In April 1728 he was appointed chaplain to George II. His tragedy, “The Brothers,” which had been in rehearsal, was prudently withdrawn. It is a play superior to “Busiris,” but very much inferior to “The Revenge.” Full of passion and poetry, of startling scenes, and vivid images, its subject is unpleasing, and the various perplexities of the plot are not skilfully disentangled.
In the same year he published “A True Estimate of Human Life,” written with force and ingenuity; and a long and very loyal sermon, preached before the House of Commons, on the Martyrdom of Charles I. It was entitled, “An Apology for Princes; or, the Reverence due to Governments.”
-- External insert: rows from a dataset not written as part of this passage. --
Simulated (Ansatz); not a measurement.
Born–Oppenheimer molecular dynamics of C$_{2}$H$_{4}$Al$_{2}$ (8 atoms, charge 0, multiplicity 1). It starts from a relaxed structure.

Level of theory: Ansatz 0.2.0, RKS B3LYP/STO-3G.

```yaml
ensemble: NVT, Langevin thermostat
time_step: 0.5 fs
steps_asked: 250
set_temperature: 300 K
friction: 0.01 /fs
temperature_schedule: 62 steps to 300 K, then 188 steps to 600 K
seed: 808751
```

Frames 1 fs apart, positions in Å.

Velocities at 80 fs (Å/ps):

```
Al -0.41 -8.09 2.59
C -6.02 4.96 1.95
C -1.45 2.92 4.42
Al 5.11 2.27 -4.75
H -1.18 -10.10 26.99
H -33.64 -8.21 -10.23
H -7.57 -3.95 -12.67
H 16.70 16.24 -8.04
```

Hitherto Young had lived on the proceeds of his fellowship, and on presents from Wharton, who, at his death, too, left him a pension. He became now, however, very naturally anxious for promotion in that new sphere on which he had entered, and was compelled, proh pudor! to lay his case before Mrs Howard, the favourite mistress of George II.—that identical “good Howard,” who figures so curiously in the famous scene between Jeanie Deans and Queen Caroline. The fact of the application, as well as the terms of the letter he wrote her, renders this the most humiliating incident in all Young’s history. In 1730, he published “Imperium Pelagi,” another naval lyric, as bad and much longer than his “Ode to Ocean.” In the same year he wrote an epistle to Pope, which resembles a coarser and more careless production of the little man of Twickenham.
In July 1730, Young was presented by his college to the rectory of Welwyn in Hertfordshire. We refer our readers, for various delightful speculations and anecdotes about his residence and labours there, to Bulwer’s Student. He was a powerful preacher. His sermons seem to have been striking in thought, rich in image, intensely practical in tendency, and were delivered with great animation and effect. It is told, that on one occasion, while preaching at St James’s before the Court and His Majesty, on some subject of transcendent importance, and not being able to command the attention or awaken the feelings of his audience, he at length threw himself back into the pulpit, and burst into tears. That was itself a sermon! The figure of this weeping Titan, who could have rent rocks and severed mountains, but who had failed in breaking the hearts of any of his courtly hearers, is one of the most affecting in the annals of pulpit oratory. Alas! what preacher who has ever aimed at Young’s object, has not been at times tempted to assume Young’s attitude, and to shed Young’s bitter and burning tears? “Who hath believed our report, and to whom is the arm of the Lord revealed?”
In 1731, Young, at the mature age of fifty, married the Lady Elizabeth Lee, daughter of the Earl of Lichfield, and widow of Colonel Lee. This marriage sprung out of his father’s acquaintance with Lady Ann Wharton, who was co-heiress of Sir Henry Lee of Ditchley in Oxfordshire, and seems to have been very happy. He next published another of those stupid odes by which he seemed predestined to disgrace his genius, entitled “A Sea Piece.” It was as though Milton had tried to write Anacreontics. A few years afterwards appeared “The Foreign Address, or the Best Argument for Peace,” occasioned by the posture of affairs in which the British fleet was then placed, and written in the character of a sailor. It is a mere tissue of sounding verbiage—or, as Hamlet hath it, “Words, words, words.” About this time Young met with Voltaire, who, according to the story, was ridiculing Milton’s allegory of “Death and Sin,” when our hero struck in with the extempore epigram:—
“Thou art so witty, profligate, and thin,
That thou thyself art Milton, Death, and Sin.”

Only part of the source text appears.